Computer simulations show the electron flux from one atom to the others.
Image courtesy: TU Wien
Quartz glass, irradiated by a laser pulse, becomes a metal for a very short span of time (femtoseconds) and returns to its original state immediately afterwards. This phenomenon has now been explained by Vienna University of Technology (TU Wien) scientists in partnership with Tsukuba University researchers with the help of large-scale computer simulations.
According to quantum mechanical principles, an electron in a solid material is capable of occupying various states. At a high energy state, an electron can move freely between atoms.
Georg Wachter, one of the researchers, said that besides transferring energy, the entire pattern of attainable electron states in the quartz glass is completely modified by the laser pulse.
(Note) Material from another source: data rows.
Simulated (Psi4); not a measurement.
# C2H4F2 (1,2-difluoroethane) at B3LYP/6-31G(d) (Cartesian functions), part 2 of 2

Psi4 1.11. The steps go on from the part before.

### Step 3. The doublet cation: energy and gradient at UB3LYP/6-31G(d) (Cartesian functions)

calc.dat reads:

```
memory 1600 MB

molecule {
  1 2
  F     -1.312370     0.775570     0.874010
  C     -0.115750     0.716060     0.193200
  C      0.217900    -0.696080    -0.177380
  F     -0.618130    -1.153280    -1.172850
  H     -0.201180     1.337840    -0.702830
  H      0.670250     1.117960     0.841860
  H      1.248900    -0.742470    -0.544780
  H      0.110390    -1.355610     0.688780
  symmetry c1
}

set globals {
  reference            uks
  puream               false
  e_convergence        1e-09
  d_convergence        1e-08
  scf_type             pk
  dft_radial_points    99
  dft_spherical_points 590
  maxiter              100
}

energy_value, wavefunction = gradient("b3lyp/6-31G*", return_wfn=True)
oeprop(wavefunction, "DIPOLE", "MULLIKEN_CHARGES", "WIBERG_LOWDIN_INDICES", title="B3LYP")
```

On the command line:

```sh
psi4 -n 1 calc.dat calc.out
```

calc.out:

As a result, an electron that is normally attached to an oxygen atom in the quartz glass is exchanged to another atom, thereby resembling a free electron as in the case of a metal.
Following this separation, the electrons are driven towards one direction by the electric field of the pulse, causing the flow of an electric current. The electrical conduction can be sustained for a while by applying extremely strong laser pulses.
Joachim Burgdörfer of TU Wien said that simulating these phenomena is a challenging task as several quantum processes need to be considered at the same time.
Supercomputers have been used to calculate the electronic structure of the quartz glass, electron-electron interactions, and the laser-electron interaction.
The researchers have studied the time evolution in slow motion using the computer simulations to explore the changes in the material, he added.
When a material is illuminated the laser pulse, its properties are changed due to the ionization of atoms and the modification of the electronic structure.
In this case, the current flow is a thousand folds faster when compared to transistors which work on a picosecond time scale.
The computer simulations demonstrate that the ultra-fast current is greatly influenced by the chemical bonds and crystal structure of the quartz glass.
The researchers will perform experiments on different materials in order to find the way of using this phenomenon more efficiently.